I've traveled from Mumbai to Aurangabad to visit the magnificent Ellora and Ajanta caves. I took the overnight sleeper train from Mumbai which arrived at 4am. This is now the third time I've had a 4am arrival on the sleeper train and arriving at such an unearthly hour is no longer beginning to bother me as much. And all because of my new alarm clock ... planned power outages at 6am in order to load shed during the hottest time of year, when everyone if electricity-guzzling with AC. The damn snooze button does not work either. At ten past six I am wide awake in a sweat ... time for the day to begin ...
Ledise and Gints, welcome to the toilets near Ajanta.
Ellora and Ajanta are quite a trek, nestled up in the northern part of the Maharashtra state, a sometimes desolate, hot, and dry place, that is, until the monsoon hits in June. Its littered with lots of small hillocks, forts, mosques and small Hindu temples centered around several small towns and villages. It is here that from the 2nd century BC, a community of Buddhist monks set up shop in the cliffs of Ajanta and later on, in Ellora.
These guys were ambitious. At Ajanta they chiseled out some 28 caves to use as monasteries and places of worship or meditation. Each being in the region of 50m x 50m, some bigger, it must have been a humongous effort to excavate and then carve to the perfection that they have achieved in many of the caves. There must have been a massive crew to support the monks and it must have taken a long time to excavate the massive amount of rock required. To finish it off they sculptured the pillars, doorways, windows and shrines to Buddha. Finally they decorated the walls with amazing paintings, that have survived to this day and rate as the finest art to have survived from an ancient civilization. The paintings are exquisite and have been fortunate to survive this long, primarily as Ajanta was abandoned around the eighth century AD and, with its cliffside location, in a remote gorge, it remained relatively untouched until it was 'rediscovered' by a British party in the early 19th century. I was impressed, but even more so when i visited Ellora.
Whilst in Ellora I was struck by the sheer number of caves and the vast volume of rock that has been excavated. In all, some 34 caves, a mix of Hindu, Jain and Buddhist were carved from Volcanic rock. All the caves are monolithic (I did not see a single bit of block-work), a fine testament to the attention to detail and the lack of errors in the work. And it was a serious amount of excavation, all with by chisel and hammer. Its just hard to fathom. In just one temple, the Kailash Temple, the amount of rock probably exceeds the total volume of a number of Welsh caves I regularly visit, such as Eglwys Faen. And then there is the exquisite sculptures, which are unbelievably prolific in all the various caves, but unlike Ajanta, Ellora has had many sculptures defaced due to the influence of Muslim faith in the thirteenth century. I recommend a visit to everyone.

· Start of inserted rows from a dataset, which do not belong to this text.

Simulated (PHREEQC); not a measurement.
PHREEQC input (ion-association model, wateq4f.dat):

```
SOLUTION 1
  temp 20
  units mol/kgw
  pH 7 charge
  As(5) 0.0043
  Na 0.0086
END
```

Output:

For the past day I've traveled with a fine chap from France, who is coming to the end of his six month stay in India. He's had a bit of a rough ride; Amongst many things, he had to haul up in Varanasi for two weeks to be treated for Rabies after being bitten by a dog while he was wondering the streets at 1am. Prior to this he got really sick after drinking tap water. He now only drinks bottled water, but he's the only traveler I've met, who's been brave enough to go near tap water. But then he's a hard chap, while he was in Lima, Peru, he caught dengue fever (who needs repellent and a mossy net hey ?) and then was then robbed of his possessions on a late night Lima City bus by some guy brandishing a syringe of blood.
Traveling in Maharashtra state is very different to traveling I have done in the south of India. English is not used frequently and there is a resurgence of the Marathi language. Shops and road signs are in Marathi and that means I can't find a internet cafe, unless I know what 'Internet' it looks like in Marathi script or I find someone who speak enough English. I am sure this is a taster of rural China to come later in my trip.
While here, I bought some sunscreen. I am always a little suspect of cheap and shoddy branded sun-cream, as, not surprisingly, I don't really want to get burnt with some fake suncream in a tourist joint that does not have return business. So I opted for a bottle of L'Oreal. All seemed fine until I studied the label in a little more detail:
Looks real ? How many problems can you spot ? To check your answers against mine, click here.
Tonight I'm off to Ahmenabad in Gujarat, and then shortly on to Rajasthan. I'm currently hauled up in Jalgon waiting for my Train to Gudjarat. Without wanting to turn this blog into a literary of commercial product placements or even endorsements (L'Oreal suncream excluded), I promised to plug the hotel I'm staying in for a late checkout . Its the Plaza Hotel in Jalagon. Its very nice. The nicest 300 Rupee place in India so-far. I thoroughly recommend it, especially for a late checkout.